Thursday, August 27, 2009

How champions find hidden opportunities.

Post 313 - Everyone can make a wrong career choice from time to time. When that happens to champions, however, they don't stay around and suffer. Instead, they move up and out as quickly as they can. About 75% of the jobs available at any given time aren’t advertised. Most of these jobs are found by word-of-mouth, so that’s where it makes sense to devote the greatest part of your job-search time. When jobs aren’t advertised, being in the right place at the right time is critical.

Make your own opportunities.
Maybe there’s a company you've read about and thought, "I'd like to work there," but you’ve never see them advertising vacancies. Nevertheless, send in your resume. Then try picking up the phone and asking for a job. I got my first job at Mullard Electronics in London that way. I hadn’t heard back after submitting my resume, so I phoned the company, said I was in town for a few days, and asked if I could stop by and submit it again. They said sure. When I went to their offices, they said they’d just received a position requisition that morning that seemed to fit my qualifications. At my request, they arranged an interview for that afternoon. I hit it off really well with the director who interviewed me, was hired on the spot, and started work the following week. In golf and in life, timing is everything.
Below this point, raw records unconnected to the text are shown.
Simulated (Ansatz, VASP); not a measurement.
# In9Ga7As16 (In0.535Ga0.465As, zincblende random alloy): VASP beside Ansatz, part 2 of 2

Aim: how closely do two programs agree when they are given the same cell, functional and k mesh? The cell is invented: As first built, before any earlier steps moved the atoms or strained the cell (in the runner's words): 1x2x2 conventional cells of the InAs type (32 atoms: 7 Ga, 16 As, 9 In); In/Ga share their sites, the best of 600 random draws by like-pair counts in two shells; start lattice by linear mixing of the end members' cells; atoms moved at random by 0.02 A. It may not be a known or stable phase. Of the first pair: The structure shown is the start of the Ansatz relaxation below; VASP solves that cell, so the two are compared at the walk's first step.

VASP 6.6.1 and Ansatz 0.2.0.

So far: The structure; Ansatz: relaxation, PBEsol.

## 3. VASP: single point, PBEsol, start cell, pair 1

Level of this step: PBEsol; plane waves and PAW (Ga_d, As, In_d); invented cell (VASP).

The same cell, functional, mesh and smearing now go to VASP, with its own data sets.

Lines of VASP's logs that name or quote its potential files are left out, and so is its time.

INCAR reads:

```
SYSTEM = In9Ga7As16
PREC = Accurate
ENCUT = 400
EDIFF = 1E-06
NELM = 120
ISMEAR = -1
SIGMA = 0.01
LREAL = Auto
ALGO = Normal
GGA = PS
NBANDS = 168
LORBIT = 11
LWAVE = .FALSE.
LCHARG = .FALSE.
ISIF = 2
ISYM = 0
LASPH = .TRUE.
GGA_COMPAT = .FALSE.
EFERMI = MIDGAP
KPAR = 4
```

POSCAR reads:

Many companies rely on employees to bring in new talent. It’s cheaper to recruit this way instead of placing ads or using a recruiting firm. So, your job search isn’t something you want to keep to yourself. Let other people know what you’re looking for and how well you’re qualified. The more people you tell the better. Start by having coffee or lunch with previous coworkers. When you meet - and this is very important - only ask them for information and advice. Don't put anyone on the spot so they think you’re expecting them to find you a job. Ask friends and contacts if they know of any vacancies at their company or at their friends' companies. If so, you may find your name being submitted at a higher level than if you were applying for a job that’s been publicly advertised.

How to get past the gatekeepers.
If you have the hiring manager’s phone number, call early – before 8 am, or late – after 4:30 pm, or at the 10:05 break time, or during lunch, to get around gatekeepers so you can speak to the person directly. Do this every day for several weeks. If you leave messages and the person doesn't know you already, don’t expect them to be returned. Still no luck? Personal assistants and secretaries can help or hinder depending on how you treat them. Be polite, confident, relaxed, friendly and direct. Remember, the less information you give out, the fewer the objections you invite. Try to sound like a champion. Listen to senior managers on the phone and model their pace, tone, pitch, pauses and emphasis. As a general rule senior people speak more s-l-o-w-l-y. For example: "Hello, this is John Cotter. If you could let Scott know that John is on the line for him? Thank you.” Record your approach and listen. If you were a gatekeeper, would you let the person on the recording through? Try practicing with a friend before you start calling.

When you leave a message and your goal is to receive a call back, a successful voice-mail should always:
• Have a professional tone with a direct message,
• Be at least one minute in length,
• Be fun and unique to engage the listener,
• Include your complete name, number and the purpose of your call.
Being professional is important but being fun will get your call returned. When you leave your complete name and number, you're just a number. The longer your message, the less likely it is to be returned. Fun doesn't have to be falling-down funny but leaving a unique message will usually engage the listener. Remember, the purpose of your voice-mail is to get someone to return your call. It's not to make a sale or make an appointment - it's just to get a returned call.

Practice your pitch.
Once your call has been returned or put through, know what you want to say and speak clearly. Your pitch may go something like this. "Hi, Scott, my name is John. I’m calling about vacancies in the marketing department - is this a good time to talk?" If it isn't, suggest another time; "OK, if I call back at 4.30pm, will you be free then?" Speaking with confidence and pinning down a time to talk is important. Ask for a direct extension and call back at the proper time.

Keep your pitch short, sweet and include the right information - your name, where you’re currently working, why you’re calling, and what you want (a job with more opportunities, a meeting to discuss vacancies, etc.) If the answer is yes, then pin down a time that week or next and consider the meeting a job interview. If the answer is no, ask if you can send your resume with a list of your accomplishments and email your contact details in case something comes up in the future. Keep a record of all your calls and the firms’ responses. Make a note if you’re told, "There's nothing now, but call us back in six-months." Then call back at the suggested time.

Watch your self-talk.
Hope is not a state of the world but a state of mind, an orientation of the spirit. Vaclav Havel in an essay, Never Hope Against Hope, writes, “Hope is definitely not the same thing as optimism. It is not the conviction that something will turn out well, but the certainty that something makes sense, regardless of how it turns out. It is this hope, above all, that gives us strength to live and to continually try new things, even in conditions that seem hopeless.”

So, as you search, make sure your self-talk is about being extraordinary! Focus on your highest and best use. A lot of self-talk is negative – who I want to be that I’m not or what I want that I don’t have. Don’t go there. Our emotions are governed by the stories we tell ourselves.